KDE 4.2, NEPOMUK and Linux distributions
NEPOMUK and Strigi do not work in the vast majority of Linux distributions. We'll see why, and how we can fix that.
What NEPOMUK is about
The stable KDE 4.2 release is a phenomenal work of art that lets every application share and modify metadata using an unified ontology, all mediated through the great D-Bus protocol. This is known as NEPOMUK and the way it works is as follows:
- There is a daemon that starts up when your desktop environment starts. This daemon (the NEPOMUK daemon) starts a bunch of little services -- storage backends, query server, indexer (known as Strigi).
- This daemon latches onto the D-Bus session associated with your desktop environment. It sits there listening to queries -- they can be questions in SPARQL, or method calls to get/set specific pieces of metadata.
- The daemon mediates the job of searching the storage backends and manipulating the data.
- Applications query it through D-Bus using a standardized interface that works for full-text-search queries and other sorts of metadata-related queries.
This provides a central location which applications can access the metadata, either directly through D-Bus or abstracted through the available application libraries. It's a rather powerful idea, since applications no longer need to link directly to metadata libraries or use ad-hoc methods like stat calls to piece together metadata for files in your computer.
Couple this with a KIO slave called nepomuksearch:
, and you have live searches or data feeds for your applications. That's right, you can put a list of files tagged TO-DO or a list of files with the word rabbit right on your desktop.
Or at least you ought to be able to.
The problem
The problem is that NEPOMUK simply does not work in KDE 4.2 as it was supposed to work.
The database technology used in NEPOMUK is called Soprano. It was chosen because it has several pluggable backends (sort of on-disk formats). The problem with Soprano is that its default backend (the Redland one) does not support certain query methods on its database, methods that NEPOMUK requires. So the NEPOMUK developers decided to use the Sesame2 backend, which is feature-complete and fast enough for their needs.
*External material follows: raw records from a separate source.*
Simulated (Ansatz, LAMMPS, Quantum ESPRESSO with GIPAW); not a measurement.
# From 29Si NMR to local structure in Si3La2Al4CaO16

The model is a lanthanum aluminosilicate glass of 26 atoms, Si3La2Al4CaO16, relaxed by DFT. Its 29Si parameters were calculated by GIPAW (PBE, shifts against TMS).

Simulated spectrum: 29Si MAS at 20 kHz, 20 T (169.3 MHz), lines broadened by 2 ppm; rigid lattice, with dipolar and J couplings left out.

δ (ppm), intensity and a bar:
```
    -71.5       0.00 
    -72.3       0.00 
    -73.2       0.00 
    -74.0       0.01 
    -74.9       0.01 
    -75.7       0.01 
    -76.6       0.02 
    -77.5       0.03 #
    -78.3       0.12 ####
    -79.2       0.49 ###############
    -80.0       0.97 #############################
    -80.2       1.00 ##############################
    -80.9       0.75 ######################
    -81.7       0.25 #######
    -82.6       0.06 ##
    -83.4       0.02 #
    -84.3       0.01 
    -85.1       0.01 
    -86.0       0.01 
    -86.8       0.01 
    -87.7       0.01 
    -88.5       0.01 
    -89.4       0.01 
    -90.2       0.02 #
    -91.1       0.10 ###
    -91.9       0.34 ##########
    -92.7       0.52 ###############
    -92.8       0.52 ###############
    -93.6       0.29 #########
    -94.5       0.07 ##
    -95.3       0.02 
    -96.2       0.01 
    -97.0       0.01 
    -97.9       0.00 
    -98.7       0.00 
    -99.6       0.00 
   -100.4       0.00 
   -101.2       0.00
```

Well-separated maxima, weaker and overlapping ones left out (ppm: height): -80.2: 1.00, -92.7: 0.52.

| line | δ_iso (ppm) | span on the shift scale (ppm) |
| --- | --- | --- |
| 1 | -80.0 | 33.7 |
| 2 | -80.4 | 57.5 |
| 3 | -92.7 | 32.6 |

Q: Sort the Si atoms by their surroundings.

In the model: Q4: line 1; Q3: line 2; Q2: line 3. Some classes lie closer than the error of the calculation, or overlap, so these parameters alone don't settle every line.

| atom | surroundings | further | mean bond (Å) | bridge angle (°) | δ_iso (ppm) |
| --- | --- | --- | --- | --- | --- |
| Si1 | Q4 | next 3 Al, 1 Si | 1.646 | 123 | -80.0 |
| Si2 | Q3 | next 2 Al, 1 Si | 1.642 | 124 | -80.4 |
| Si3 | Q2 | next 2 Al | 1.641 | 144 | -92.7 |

One problem, though: Sesame2 is a Java library that almost nobody in the distribution world has bothered to package for almost no distributions. And with good reason too -- most distributions require a compilation from source, while the Sesame2 backend is being distributed as a JAR file instead.
The result is clear: nepomuksearch:
(the whole point behind NEPOMUK) does not work in any distribution except perhaps for Mandriva.
And, in that manner, the NEPOMUK developers royally tied themselves up into a Gordian Knot.
The fix
...is already deployed in the latest Fedora 15 and 16, which includes KDE 4.7 and a staggering number of bug fixes to NEPOMUK.